Press statement by Kua Kia Soong, SUARAM Adviser 19 Feb 2019

Pakatan Harapan rode to power in GE14 on a groundswell of disgust that Malaysians felt against the blatant scale of corruption committed by the former BN regime. While PH targeted Najib and the 1MDB scandal in their campaign strategy, the coalition was fully aware of the fact that corruption extends beyond bare-faced kleptocracy. That is why the PH manifesto in GE14 decried the patronage practised by BN in appointing politicians and their partisans in state institutions. It is time Malaysians take a stand on these facets of corruption in our institutions for if we don’t, we will find our country is forever doomed to an age of mediocrity.

What is alarming is that since PH came to power on May 9 last year, they have reneged on this most important of promises and we have seen more and more cases of political patronage and co-option of NGO activists into state institutions. Political patronage involves the appointment or hiring of a person to a government post on the basis of partisan loyalty. Such appointments at the national, state, and local levels of government are used to reward the people who help them win and maintain office and to build strength within their respective parties.

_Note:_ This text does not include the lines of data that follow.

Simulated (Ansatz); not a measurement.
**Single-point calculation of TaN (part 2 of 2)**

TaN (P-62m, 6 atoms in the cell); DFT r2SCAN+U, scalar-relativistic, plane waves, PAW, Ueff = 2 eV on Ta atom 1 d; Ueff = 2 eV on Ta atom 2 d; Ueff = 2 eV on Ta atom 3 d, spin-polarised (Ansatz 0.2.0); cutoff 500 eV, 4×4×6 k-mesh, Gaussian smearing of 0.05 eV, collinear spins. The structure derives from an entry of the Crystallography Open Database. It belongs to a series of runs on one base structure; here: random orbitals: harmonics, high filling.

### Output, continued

It is time for all Malaysians who had hoped for a “new Malaysia” to call for a halt to this “moneyless form of corruption” and to restore merit-based criteria for entry into state institutions.

Moneyless form of corruption

This “moneyless form of corruption” that Transparency International calls ‘patronage’ is important and insidious where the state appoints friends, relatives, political supporters including NGO activists into public jobs which, without the official’s influence, they would not obtain. Thus, without hiring/appointing personnel on the basis of merit, such placements ensure that society as a whole suffers as Malaysia has suffered all these years.

Today, the Prime Minister controls Malaysia’s leading investment arm and sovereign wealth fund, Khazanah Nasional while Economic Affairs Minister Azmin Ali controls numerous GLCs that were once controlled by the Finance Ministry. Harapan had pledged in their GE14 manifesto that politicians would not be appointed as directors of government enterprises. Furthermore, at the Sept 1, 2018 Congress on the Future of Bumiputeras and the Nation, Mahathir stressed the need to reinstitute the practice of “selective patronage”, targeting bumiputeras.

Prof Terence Gomez, who has studied corporate scandals in Malaysia reminds us:

“A thoughtful assessment of these scandals would have exposed a structural framework that allowed politicians to exploit institutions in various ways to serve vested political and economic interests. One possible reason why the NACP does not assess this structural framework that so easily facilitates corruption is its focus on individuals and integrity, linking them to governance and ending with a discussion on the abstract concept of “human governance”, with the ultimate aim of “Living Correctly, Not Corruptly”. Such slogans will not eradicate corruption.”

Appointing cronies regardless of qualifications

The recent revelation of public officials with dubious academic qualifications exposes the nature of cronyism. Cronyism is the practice of partiality in awarding jobs and other advantages to friends, family relatives or trusted supporters regardless of their qualifications. This includes doing favours for partisan organizations, giving desirable ambassadorships to exotic places.

By manipulating the screening and selection of executive bureaucrats, political leaders can indirectly

control the policy preferences that are carried out and enforced. It is instructive that the Madras High Court has recently ruled that “political interference and influence in appointments is also corruption.”

Merit appointments and effectiveness of the bureaucracy

The 1997 World Development Report emphasised the important link between merit appointments and bureaucratic capability. The Report had delved into the depth of political appointments in government departments. It stressed merit-based appointment as a plank in an anti-corruption strategy. Merit can be defined as ‘the appointment of the best person for any given job’. It is well-known that in any organisation, good selection methods lead to the subsequent performance of staff and the organisation as a whole. A visible merit-based appointment system, where breaches of good practice are self-evident, clearly makes it easier for citizens to hold government to account in this area. We thus need a politically neutral, merit-based career civil service.

Ultimately, institutional mechanisms, such as the Ombudsman, Auditor-General’s Office, or one-time commissions aimed at curbing corruption must be given teeth to do their job. More importantly, the role of the media and pressures exercised by members of the public are crucial when it comes to holding officials accountable.